Which product (Mallet or Weka) is better for text classification task:
Simpler to train
Better results
Documentation
I'm new for this problem so any comments will be great
MALLET is much easier to use and does most of its job invisibly. You don't have to convert the format of anything either, you just give it text files and it gives you back results.
Weka requires converting the text into a particular format (the Weka script for doing so it so slow and inefficient that I would recommend you write your own).
The problem with MALLET is that the training uses GB of memory and it can take hours, if you have large training sets.
Weka has more documentation, but most of it makes no sense. MALLET has very little documentation but is very simple to use.
To be honest, after testing the both of them, I opted for writing my own classifier.
I'm really enjoying Weka vs Mallet. Maybe I don't know enough yet, but doing machine learning with a GUI is awesome. You can tweak parameters and run different experiments (keeping the results of past experiments in front of you, too) very easily. I'm new to Weka, so this is FWIW.
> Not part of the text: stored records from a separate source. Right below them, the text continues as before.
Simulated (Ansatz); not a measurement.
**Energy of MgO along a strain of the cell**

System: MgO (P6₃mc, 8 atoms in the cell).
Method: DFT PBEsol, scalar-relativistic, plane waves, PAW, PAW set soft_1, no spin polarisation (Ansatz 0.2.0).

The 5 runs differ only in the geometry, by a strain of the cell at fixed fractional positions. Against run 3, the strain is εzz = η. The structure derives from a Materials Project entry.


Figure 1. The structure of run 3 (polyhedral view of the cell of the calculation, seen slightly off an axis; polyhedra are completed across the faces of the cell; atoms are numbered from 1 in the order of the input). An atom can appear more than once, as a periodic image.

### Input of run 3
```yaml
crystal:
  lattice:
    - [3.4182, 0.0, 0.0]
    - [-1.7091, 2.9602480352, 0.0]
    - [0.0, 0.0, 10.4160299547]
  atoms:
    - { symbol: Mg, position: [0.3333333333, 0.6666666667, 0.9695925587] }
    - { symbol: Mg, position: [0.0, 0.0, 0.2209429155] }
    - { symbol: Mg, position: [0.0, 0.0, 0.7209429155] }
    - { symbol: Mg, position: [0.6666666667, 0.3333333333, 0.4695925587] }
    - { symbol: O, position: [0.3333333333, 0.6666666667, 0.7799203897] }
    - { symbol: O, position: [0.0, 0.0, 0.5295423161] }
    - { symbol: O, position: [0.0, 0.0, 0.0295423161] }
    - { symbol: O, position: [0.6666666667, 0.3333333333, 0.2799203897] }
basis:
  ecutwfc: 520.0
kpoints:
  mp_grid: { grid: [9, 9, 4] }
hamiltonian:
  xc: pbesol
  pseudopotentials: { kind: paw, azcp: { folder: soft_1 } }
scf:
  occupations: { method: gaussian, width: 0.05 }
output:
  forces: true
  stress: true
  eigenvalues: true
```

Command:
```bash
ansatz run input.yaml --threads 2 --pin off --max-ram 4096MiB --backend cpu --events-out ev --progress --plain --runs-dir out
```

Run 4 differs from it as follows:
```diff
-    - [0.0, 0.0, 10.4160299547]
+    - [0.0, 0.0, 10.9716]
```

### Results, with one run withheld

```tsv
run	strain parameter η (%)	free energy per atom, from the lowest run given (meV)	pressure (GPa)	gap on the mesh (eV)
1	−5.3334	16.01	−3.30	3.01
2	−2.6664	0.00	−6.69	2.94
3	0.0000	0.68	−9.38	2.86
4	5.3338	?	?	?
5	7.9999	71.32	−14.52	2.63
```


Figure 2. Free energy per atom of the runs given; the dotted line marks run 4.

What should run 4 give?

As far as which one is simpler to train, I find Weka simpler. I don't know what kind of control you can have over your feature space by just pointing Mallet at some text (maybe it's good enough), but my experience with Mallet was comparable to Weka... writing scripts to get the input in the proper format, with the caveat that I had to do multiple steps to utilize some kind of serialized version of the data in Mallet.
Regarding your other questions, I can't really answer them right now, but am hoping this answer doesn't get downvoted 'cause it's good information to be out there, anyway.